Mustafa Kemal, modern Turkey’s founding father was an avid consumer of Cevdet’s journal, and also an admirer of Japan’s modernisation and military prowess. He would describe Japan as “a warrior nation” whilst he was training at the Ottoman Empire’s War College.[30] A contemporary of Mustafa Kemal, Halide Edip, famous author and feminist would name her son ‘Hasan Hikmetullah Togo,’ in honour of Admiral Togo Heihachiro who led the attack on Port Arthur.[31] Musa Kâzım Karabekir, a leader in Turkey’s War of Independence, a general and Speaker of the Grand National Assembly also identified greatly with the Japanese during the conflict when he was a student at his military academy. “We were seeing the achievements of the Japanese as our own” he wrote in his memoir, “we were hooraying ‘Long live Admiral Togo,’ the man who destroyed the Baltic fleet.”[32]

Many from the Young Turk movement who would go on to take part in the founding of the Republic of Turkey however didn’t think the Japanese success pointed to alternative forms of modernisation. Zia Gokalp challenged this idea when he said “there is only one road to salvation… to adapt ourselves to Western civilization completely!”[33]

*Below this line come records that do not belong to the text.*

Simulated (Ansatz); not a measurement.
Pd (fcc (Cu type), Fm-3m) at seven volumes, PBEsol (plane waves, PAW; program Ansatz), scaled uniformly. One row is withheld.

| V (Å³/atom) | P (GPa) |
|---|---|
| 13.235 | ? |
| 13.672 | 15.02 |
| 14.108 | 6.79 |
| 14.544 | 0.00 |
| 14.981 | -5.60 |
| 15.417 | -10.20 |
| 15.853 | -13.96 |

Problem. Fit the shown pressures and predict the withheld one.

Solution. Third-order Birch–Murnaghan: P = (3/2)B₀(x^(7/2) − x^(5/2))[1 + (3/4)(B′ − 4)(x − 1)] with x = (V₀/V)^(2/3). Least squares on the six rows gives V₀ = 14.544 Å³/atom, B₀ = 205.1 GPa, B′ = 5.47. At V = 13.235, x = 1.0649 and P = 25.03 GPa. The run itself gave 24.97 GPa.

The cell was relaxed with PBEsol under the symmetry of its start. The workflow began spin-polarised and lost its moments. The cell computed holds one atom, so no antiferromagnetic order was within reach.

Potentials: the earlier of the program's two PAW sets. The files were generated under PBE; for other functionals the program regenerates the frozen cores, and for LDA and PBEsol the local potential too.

The impact went beyond the Anatolian and Balkans territories of the Ottoman realms having a huge impression on the Arab provinces of the Ottoman Empire too. Sati al-Husri, a prominent Ottoman intellectual, and later Arab nationalist equally hypnotised by Japan’s victory over Russia, visited the Japanese embassy in Berlin when in Europe in 1910. He would return to Istanbul with ideas to share following his meeting and said,

“For nations that have remained very much behind on the road to progress, like us, and who are now obliged to advance with great rapidity, the Japanese are among the examples that must be examined with the greatest care.”[34]

He would go onto scold the Ottomans for failing to learn quicker given the empire’s proximity to Europe unlike Japan which was in the Far East:

“it is as though there has come to be a virtual wall of China or a great ocean between us and the Europeans who used to stand so close, among us even, so that for centuries, we passed the time unaware, without gaining a share of the intellectual, industrial, political, and social advancements and revolutions which occurred in the civilised world”[35]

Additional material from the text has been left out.